Saturday, March 31, 2012

How to Cook Japanese Rice with a Rice Cooker

I've always made rice in a rice cooker. The one I currently own was handed down to me from my Mom, and it's the PERFECT size for me, since it makes just 3 cups. She loaned me her large, 10-cup cooker, but I pretty much always use my little model. It's nothing fancy like the new Neuro-Fuzzy or Micom models, but it has one job to do, and it does it well. 

The cooker should have come with a measuring cup for the rice. However, this cup, as a Japanese cup is not the same as an American cup. A Japanese cup is 6oz, compared to the American 8oz. So, if you don't have a Japanese measuring cup, simply use 3/4 of an American cup instead. 

Rice cookers are pretty idiot-proof; in addition to supplying the rice measuring cup, the pot will have lines indicating the water level. 

The hardest part of making rice in a rice cooker is the washing and soaking. You can't just toss in some rice and water, flip the switch and expect perfect rice. So, here's how to do it the right way, for perfect rice EVERY time.

Measure out your rice into the rice cooker pot. Here, I'm using 2 Japanese cups (12oz total), so, if using American cups, use 1 1/2 cups. 

Of course, make sure you're using Japanese rice; it's a short-grain rice, which is what makes it nice and sticky. 

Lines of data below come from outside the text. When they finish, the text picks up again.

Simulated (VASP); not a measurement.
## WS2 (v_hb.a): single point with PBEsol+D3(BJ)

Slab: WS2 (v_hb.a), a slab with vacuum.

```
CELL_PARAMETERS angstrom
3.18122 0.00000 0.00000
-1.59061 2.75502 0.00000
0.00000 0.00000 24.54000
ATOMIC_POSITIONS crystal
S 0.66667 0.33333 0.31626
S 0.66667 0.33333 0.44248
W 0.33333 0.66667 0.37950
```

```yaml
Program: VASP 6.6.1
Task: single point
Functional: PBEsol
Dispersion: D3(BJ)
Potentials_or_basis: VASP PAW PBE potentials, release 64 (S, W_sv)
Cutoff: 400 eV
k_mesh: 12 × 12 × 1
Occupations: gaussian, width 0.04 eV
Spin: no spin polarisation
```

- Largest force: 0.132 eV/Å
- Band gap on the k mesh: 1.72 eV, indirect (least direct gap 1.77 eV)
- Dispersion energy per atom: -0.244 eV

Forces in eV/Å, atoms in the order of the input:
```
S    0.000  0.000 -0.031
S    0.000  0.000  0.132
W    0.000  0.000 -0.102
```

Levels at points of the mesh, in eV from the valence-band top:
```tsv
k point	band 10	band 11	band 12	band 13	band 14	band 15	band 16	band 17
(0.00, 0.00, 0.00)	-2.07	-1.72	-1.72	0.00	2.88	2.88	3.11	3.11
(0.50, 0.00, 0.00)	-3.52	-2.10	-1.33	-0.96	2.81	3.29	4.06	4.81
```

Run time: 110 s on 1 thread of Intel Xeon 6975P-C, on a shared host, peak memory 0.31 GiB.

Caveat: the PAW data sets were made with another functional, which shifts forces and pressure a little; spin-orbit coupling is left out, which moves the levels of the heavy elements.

Rinse well under running water; make sure the water isn't too hot or too cold - you want it to be just in the middle. Swish the rice around with your hands, and the water will turn opaque and white. 

Drain the water, then repeat the rinsing, swishing and draining about 2-3 times, or until the water almost runs clear. 

Finally, drain almost all of the water, then GENTLY rub the grains together with the palm of your hands. Treat the rice as if it were ripe berries that you don't want to crush. 

Rinse out the rice one last time. Transfer the rice to a mesh sieve and let drain for 30 minutes. 

Place the rice back in the rice cooker pot and add water (just like with the rinsing, not too hot and not too cold). For however many cups of rice (Japanese cups), simply add water to the corresponding line. Soak the rice for about 45-60 minutes, then place the pot inside the rice cooker, close the lid, and turn it on!

Once the rice has cooked, your rice cooker should switch over to a "warm" setting. Don't open that lid! 

Let the rice rest for about 15 minutes to allow the rice to finish steaming. Simply fluff with a rice paddle before serving, and you're done! 


  1. Do all those extra steps between rinsing, filling it with the right amount of water and turning it on actually do anything? I know it's traditional but I I've tried it both ways and it seemed the same to me. What sort of improvements does the longer method give you?

  2. Washing the rice is done to remove any impurities in the dry rice. All that milky water? It's from rice dust. Also, traditionally, washing is also done because it creates a more pure flavor. Rinsing multiple times ensures that all of the "dust" is removed.

    Soaking the rice yields a softer rice without that hard "bite" that undercooked rice yields.

    You CAN skip the washing/rinsing/soaking steps, but then you'd be consuming/feeding another the rice impurities, and also run the risk of undercooking the rice; when the steam is absorbed, a cleaner grain surface, as well as one already "open" to accepting more water (from soaking) will cook MUCH better.

    Think of it in the same terms as sorting/washing/soaking dried beans.

  3. I wash pretty vigorously (did you know the milky water you get it supposed to be good for plants? According to my mom anyways) but I never soaked. I suppose it wouldn't really decrease over all meal-preparation time so I'll start doing that from now on.


  4. the water from my tap is cold. Can I sue that for washing and rinsing the rice?